NY Court of Appeals Holds School Districts Must Receive Timely Notice In Tax Certiorari Proceedings

On June 9, 2016, the New York Court of Appeals unanimously ruled that noncompliance with the RPTL § 708(3), which requires a taxpayer filing a tax certiorari petition serve notice to any affected school district within 10 days of serving the municipal assessment authority, cannot be corrected through the extension of time to recommence provided by CPLR § 205(a) absent good cause for the failure to serve.

The case arose when Westchester Joint Water Works (“Taxpayer”), owner of a water supply and pipe system in the City of Rye (“City”), challenged its tax assessments for 2002 through 2010 by commencing nine tax certiorari proceedings against the City Assessor (“Assessor”). Pursuant to Real Property Tax Law (RPTL) § 708(3), the Taxpayer is required to serve the municipality and the superintendent of any school district where a portion of the real property whose assessment is at issue is.  Here, the Taxpayer served the municipality, but mistakenly served only one of the two school districts. 

After serving late notice to the second school district (“School”), the School intervened and moved to dismiss the proceeding. The City also moved to dismiss. The Taxpayer requested leave to recommence the proceeding under CPLR § 205, which provides a six-month grace period to recommence an action despite the statute of limitations for actions dismissed on grounds other than the merits. The trial court dismissed the petition as to that parcel for the School, but held the City lacked standing to move for dismissal City as it was properly served.  On appeal, the Appellate Division, Second Department upheld the School’s dismissal, while reversing with respect to the City, against whom the proceeding was almost dismissed. This was affirmed on intermediate appeal.

When the issue reached the Court of Appeals, the Court unanimously held that noncompliance with the RPTL § 708(3) cannot be corrected through the extension of time to recommence provided by CPLR § 205(a).  In so holding, the Court noted the legislative history of concern that school districts receiving notice, as well as the amendments creating the 10-day service window and requirement that failure to serve notice “shall result in the dismissal of the petition, unless excused for good cause shown.”  Reading this provision together with CPLR § 205(a), the Court found RPTL § 708(3)’s express language addressing dismissal precluded using the more general CPLR provision. The Court also noted that the lower court’s did not find good cause for Taxpayer’s failure to serve the School notice.

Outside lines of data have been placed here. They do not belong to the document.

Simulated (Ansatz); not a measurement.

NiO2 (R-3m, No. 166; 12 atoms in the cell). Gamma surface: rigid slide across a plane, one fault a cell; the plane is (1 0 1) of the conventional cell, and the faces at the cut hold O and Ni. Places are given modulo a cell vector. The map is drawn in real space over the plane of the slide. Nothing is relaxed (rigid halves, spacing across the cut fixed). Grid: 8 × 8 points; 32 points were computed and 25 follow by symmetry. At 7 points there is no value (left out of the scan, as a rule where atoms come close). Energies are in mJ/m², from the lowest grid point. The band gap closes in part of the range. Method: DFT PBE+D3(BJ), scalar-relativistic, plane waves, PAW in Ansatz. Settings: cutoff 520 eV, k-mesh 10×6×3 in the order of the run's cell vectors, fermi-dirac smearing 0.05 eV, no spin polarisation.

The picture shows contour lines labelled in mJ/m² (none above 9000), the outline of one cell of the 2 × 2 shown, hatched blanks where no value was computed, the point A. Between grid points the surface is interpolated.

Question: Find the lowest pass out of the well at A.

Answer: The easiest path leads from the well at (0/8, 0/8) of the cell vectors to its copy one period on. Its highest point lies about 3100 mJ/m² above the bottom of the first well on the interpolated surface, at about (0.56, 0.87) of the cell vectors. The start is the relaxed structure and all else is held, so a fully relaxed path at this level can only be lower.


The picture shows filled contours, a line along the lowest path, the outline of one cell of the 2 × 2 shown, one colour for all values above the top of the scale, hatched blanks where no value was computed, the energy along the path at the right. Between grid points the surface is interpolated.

Finally, the Court discussed the policy underlying the provision, emphasizing the importance of allowing school districts the opportunity to intervene in tax certiorari cases.  Specifically, the Court noted that in the event that the school has to satisfy a judgment awarded to a taxpayer, which can be quite substantial, the outcome of the proceeding could create a budget deficit or other fiscal problems for the school.

In conclusion, school districts involved in tax certiorari proceedings should be acutely aware of whether timely notice has been received.  If not, the courts will now be required to dismiss the proceeding if there was no good cause for the failure to serve notice.

The case was Westchester Joint Water Works v. Assessor of City of Rye, No. 77, 2016 WL 3189055 (N.Y. June 9, 2016).